Car makers would like us to think that their products are all new and frightfully innovative, but poke around the nether regions of their lists and you'll find a veritable Jurassic car-park of dinosaur designs. There's the Land-Rover Defender, with a lineage back to 1948; the Citroën C15 van, descendent of the Peugeot 104 of 1972; and the evergreen Caterham, its body more or less a 1957 Lotus 7.

However, the tyrannosaurus rex of the prehistoric bunch must be the Honda NSX. In 1990 it was Japan's answer to Ferrari, and it still is. It has had a couple of facelifts since, gaining what looks like a pair of old-model Prelude faired-in headlights in place of the original pop-ups. Its engine and gearbox were also updated a couple of years ago, and it boasts a six-speed manual change mated to a 3.2 litre V6 lump developing 276Ps bhp of power at 7,300rpm and 224lb ft of torque at 5,300rpm.

So, altogether pretty strong and stressed in that high-revving Honda way, but the startling bit is that there is no turbo and, thus, no entertaining whistling noises behind your head from the mid-mounted engine, which will disappoint some. The NSX relies instead on its tuning technology to get you from 0 to 60mph in 5.7 seconds, and on to a top speed of 170mph. That should not disappoint any but the worst speed freaks, and they should be locked away on a racetrack.

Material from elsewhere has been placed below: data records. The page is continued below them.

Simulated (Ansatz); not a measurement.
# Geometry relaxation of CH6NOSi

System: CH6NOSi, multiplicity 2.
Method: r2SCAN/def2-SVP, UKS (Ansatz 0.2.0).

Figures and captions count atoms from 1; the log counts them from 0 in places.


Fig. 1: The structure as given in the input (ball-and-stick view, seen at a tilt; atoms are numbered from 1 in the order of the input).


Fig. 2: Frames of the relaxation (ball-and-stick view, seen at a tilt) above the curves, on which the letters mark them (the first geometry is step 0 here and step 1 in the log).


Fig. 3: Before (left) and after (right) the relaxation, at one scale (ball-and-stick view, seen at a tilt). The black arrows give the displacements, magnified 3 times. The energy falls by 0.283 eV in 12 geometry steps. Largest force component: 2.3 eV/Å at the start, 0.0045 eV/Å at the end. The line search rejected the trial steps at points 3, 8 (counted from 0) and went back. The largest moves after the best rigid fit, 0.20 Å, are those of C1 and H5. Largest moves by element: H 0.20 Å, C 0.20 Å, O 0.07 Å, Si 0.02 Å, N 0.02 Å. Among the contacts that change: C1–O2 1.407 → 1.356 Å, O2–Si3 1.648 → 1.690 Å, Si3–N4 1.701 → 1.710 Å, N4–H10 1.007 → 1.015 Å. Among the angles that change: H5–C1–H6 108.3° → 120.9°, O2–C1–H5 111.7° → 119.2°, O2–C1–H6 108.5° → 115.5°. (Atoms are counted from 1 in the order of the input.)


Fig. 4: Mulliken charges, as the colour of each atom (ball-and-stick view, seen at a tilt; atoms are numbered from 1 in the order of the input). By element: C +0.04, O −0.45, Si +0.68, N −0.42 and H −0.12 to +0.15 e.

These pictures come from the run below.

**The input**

Indeed, all the time I was piloting the NSX along crowded roads, I wished I was on a circuit, able to explore the limits of its ability and, more to the point, mine. Push too hard in the lower gears and you feel as though the car has ever so slightly parted company with the Tarmac - and you from your senses. Yet the Honda is a practical companion. Endless acceleration and tenacious grip is balanced by a proper boot and a habit of starting first time. The only faults were a passenger door that needs a shove to shut, and a graunchiness selecting second gear when cold.

Those with £63,000 to spend on a two-seater coupé should seek out this rare beast instead of a default BMW, Porsche, Jaguar or Mercedes-Benz. Only 18 people in Britain bought an NSX last year, so at least it's exclusive, all the more so because the signs are that it won't be replaced when it does finally retire. The really ambitious might privately import the even faster NSX Type R from Japan. Or you might try a used example, with its solid Honda underpinnings, more reliable than most of its competitors. You too may learn to love its early-1990s parts-bin/retro cabin and electric-window switches shared with the Rover 45 (they're both from an old Civic, you see).

Like Madonna, this Honda's looks may be fading a little, but it still makes you stop and stare. The NSX, in other words, still has that star quality that most new cars will never, ever acquire: desirability.